When running an old MFC application in Visual Studio's debugger I've seen a lot of warnings in the Output window like the following:
Warning: skipping non-radio button in group.
I understand that in MFC you put radio buttons in groups to indicate which sets of radio buttons go together. If I remember correctly you do this by setting the "group" property of the first radio button to true, and then set the rest of the radio buttons "group" property to false.
I have three questions about this warning.
How do you get rid of this warning? Do you have to set the "group" property of all non-radio button controls to true to avoid this, or should you just set it for the first control after the last radio button?
Is there an easy way to figure out what controls or dialogs have this problem? I could open each dialog and fiddle with it until the warning pops up. This application has a lot of dialogs though, so it would be nice if there was an easier way.
What negative behavior can occur if you don't fix this warning? In other words, does this even matter?
Between the responses here and some research in old forums I think I've figured out at least how to fix my problems. Here is what I've found out for my above questions.
ChrisN and Smashery suggested that I reorder the tabs to make sure radio buttons are ordered sequentially, and this did fix some of the warnings.
Additionally, the first control in the tab order after the radio button group must have the WS_GROUP property set (or the group property set to true in the editor). This tells MFC that the radio button group has ended. Without it all remaining controls in the tab order until the next WS_GROUP will generate the warning. After doing both these things the warnings in these dialogs went away.
This is still an open question, I didn't find a good way to locate these problems without opening each dialog and waiting for warnings.
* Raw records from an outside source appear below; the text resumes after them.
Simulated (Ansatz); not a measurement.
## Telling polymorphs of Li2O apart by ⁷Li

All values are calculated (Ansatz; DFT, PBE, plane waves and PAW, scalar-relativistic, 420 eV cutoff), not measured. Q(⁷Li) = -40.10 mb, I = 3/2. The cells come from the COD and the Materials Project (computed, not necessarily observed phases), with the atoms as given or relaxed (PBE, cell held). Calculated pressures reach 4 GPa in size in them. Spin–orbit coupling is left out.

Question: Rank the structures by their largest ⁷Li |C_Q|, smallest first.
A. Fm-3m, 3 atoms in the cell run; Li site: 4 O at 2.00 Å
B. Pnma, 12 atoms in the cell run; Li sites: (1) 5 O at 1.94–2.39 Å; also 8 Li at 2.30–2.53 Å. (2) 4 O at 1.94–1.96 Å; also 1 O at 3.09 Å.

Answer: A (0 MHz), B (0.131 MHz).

If you know a dialog is creating this warning but you don't know what control is causing it, you can set a breakpoint in the DDX_Radio() function on the TRACE() call that generates the warning. This can make it easier to identify the specific control that is being complained about.
I agree with ChrisN, I can't think of any reason for this warning other than to make you double check your tab order. Elsewhere online I can't find any other reference to a problem that this might cause.